HP says it is serious about fueling its reinvention through a strong recycling policy it calls Sustainable Impact that aims to meet some lofty goals.
The company invited members of the press across the Americas to witness the process in which old HP printers, cartridges, laptops, desktops and other products bearing its logo undergo a recycling regimen. I was among those who got to visit these facilities in a suburb of Nashville, TN and catch a glimpse of just how much recovered material they deal with.
To be clear, HP doesn’t own the facilities themselves. They are actually run by Sims Recycling Solutions, the world’s largest electronics recycler in the world, with dozens of locations across five continents. HP partnered with Sims years ago to help with its takeback programs for ink cartridges.
In recent years, it tasked itself with making global operations run on 100% renewable energy by 2035 as part of the RE100 campaign set by The Climate Group. To date, HP says it has already accomplished the task in the United States.

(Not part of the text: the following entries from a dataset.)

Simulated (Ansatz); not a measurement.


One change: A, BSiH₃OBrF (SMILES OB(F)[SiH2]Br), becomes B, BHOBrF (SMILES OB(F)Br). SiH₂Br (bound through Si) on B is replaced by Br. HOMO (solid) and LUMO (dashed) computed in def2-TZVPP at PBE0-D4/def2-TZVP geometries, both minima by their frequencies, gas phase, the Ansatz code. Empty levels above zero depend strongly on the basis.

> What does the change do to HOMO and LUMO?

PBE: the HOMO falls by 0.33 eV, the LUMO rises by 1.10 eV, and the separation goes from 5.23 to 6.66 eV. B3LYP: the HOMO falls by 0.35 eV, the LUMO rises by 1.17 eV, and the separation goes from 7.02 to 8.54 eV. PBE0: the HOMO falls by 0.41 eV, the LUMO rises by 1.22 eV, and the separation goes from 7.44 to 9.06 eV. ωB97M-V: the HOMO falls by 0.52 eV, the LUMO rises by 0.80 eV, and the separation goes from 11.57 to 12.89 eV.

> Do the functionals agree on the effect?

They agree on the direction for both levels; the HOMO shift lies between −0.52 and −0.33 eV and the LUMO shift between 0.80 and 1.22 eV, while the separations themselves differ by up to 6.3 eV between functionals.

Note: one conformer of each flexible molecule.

More pertinent to the product side of the equation, the company’s major goal is to use 30% recycled plastic throughout its product line by 2025. It currently sits at 7% — meaning it will have to find a way to increase recovery and output at least four-fold to make it that far in about five years time.
As a for-profit enterprise, HP is trying to walk the line between aggressive sustainability practices and making money as a viable business. In order to do both, it will have to source more material from consumers and beyond.
How the recycling process works
When consumers drop off ink cartridges, printers, laptops, monitors and whatever other products are accepted by HP partners, like Staples and Best Buy, as an example, or send cartridges via prepaid envelopes, they end up at facilities like the Sims plant in Lavergne, TN, southeast of Nashville.
While employees prepare the collected items on various conveyor belts, automated machines do the work of separating the different materials inside. This way, they can shred them and separate plastics from metals, ink, glass and foam, among other things. The sorter I saw also dropped 12 different inkjet cartridge types to specific boxes, ensuring everything was uniform. Employees on hand confirmed the sorting machine was processing 250-300 cartridges per minute.
The shredder then chops up the plastic into small pieces for shipment to another processor. In a bit of irony, Sims ships those plastics to a company called Lavergne Group in Montreal, who uses a proprietary process to mix the recycled plastic with virgin material. So yes, the recycled plastic goes from a town called Lavergne in Tennessee to a company called Lavergne in Quebec, even though they have no relation otherwise.
Shredded plastic from water bottles and clothing hangers also make up the source material to increase volume — and ideally — make an environmental impact. One such project involved HP partnering with informal local collectors in Haiti to bring in water bottles discarded in canals and rivers to keep them from entering the ocean. The program has created 1,100 jobs for Haitians, with another 1,000 expected as HP continues to ramp up its demand.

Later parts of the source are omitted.